Seanad debates

Tuesday, 7 February 2006

Social Partnership: Statements.

 

5:00 pm

Photo of Mary O'RourkeMary O'Rourke (Fianna Fail)

I am the second one. When I was involved in the teaching union, it was quite strong as many difficult cases were arising for teachers' unions.

I remember talking to former Taoiseach Charles Haughey about the matter of social partnership. He stated that if it worked it would be beneficial but if it did not at least an attempt would have been made at it. There were many unpalatable issues. In the beginning it was a matter of placing restraints on people and hoping that we could turn the corner, which we did. However, the regime was difficult at the time. We are all forgetting that this type of social justice and social partnership goes back to the encyclical Rerum Novarum by Pope Leo XIII, which dealt in the 19th century with social justice throughout the world.
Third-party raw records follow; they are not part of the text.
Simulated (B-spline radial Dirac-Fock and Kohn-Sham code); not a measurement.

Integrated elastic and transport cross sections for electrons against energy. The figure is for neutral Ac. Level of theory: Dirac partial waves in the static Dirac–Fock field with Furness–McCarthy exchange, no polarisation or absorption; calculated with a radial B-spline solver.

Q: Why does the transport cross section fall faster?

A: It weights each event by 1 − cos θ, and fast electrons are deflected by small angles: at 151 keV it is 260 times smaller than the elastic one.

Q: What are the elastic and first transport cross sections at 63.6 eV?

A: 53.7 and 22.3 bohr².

I had forgotten how the names of the agreements were put into acronyms over the years. The Programme for National Recovery, the PNR, was the first in 1987. We gradually moved from recovery to having a better time all around. The people who spoke here today all came to the same conclusion, except perhaps for Senator O'Toole, although he may have done so also by wondering if a better way was possible of sorting out the country's situation.

Despite Senator Ross's undoubted ability to speak, which has been honed in L & Hs, etc. over the years, particularly his years in Trinity College, he still did not convince me of his argument. We know that many of the multinational companies and others are not represented by trade unions. What is he trying to tell us? I do not know. Senator Ross also discussed other issues. It was good to have a dissenting voice and another viewpoint. We cannot all be nodding our heads up and down as if a penny was being placed in a box. We all have different ways of considering these matters.

Senator McDowell is correct in stating there was a period in the mid-1990s when the social partnership process appeared to become stagnant. There was seemingly no fresh thinking in the national process of social inclusion, and it appeared that people were thinking about who could get the most from the pot over the three-year period. The inclusion of the fourth pillar was crucial.

In the beginning the process was about plain survival. The PNR was about survival as a country in economic terms and social justice did not really come into it. Interleaved in the Programme for National Recovery was the concept of whether the country survived as a sovereign nation, making up our own rules and regulations and having a full democracy. The country survived. The process progressed from this and the fourth pillar, a social pillar, was later included, after initially comprising the employers and employees, as well as the agricultural sector. The social element is not waited on breathlessly for its contribution or to see if its participation is detrimental, but it is good to have the element included. As a result, issues are considered that we would never discuss otherwise.

I agree with the idea of a ten-year programme, although I take Senator McDowell's point that it would tie the hands of future Governments, whatever their nature. I cannot foresee a Government that would not wish to continue along the path of social inclusion and social justice. A ten-year agreement may loosely tie the hands of such a Government. There would need to be a wage agreement every three years between employers and employees, and I strongly endorse such an idea.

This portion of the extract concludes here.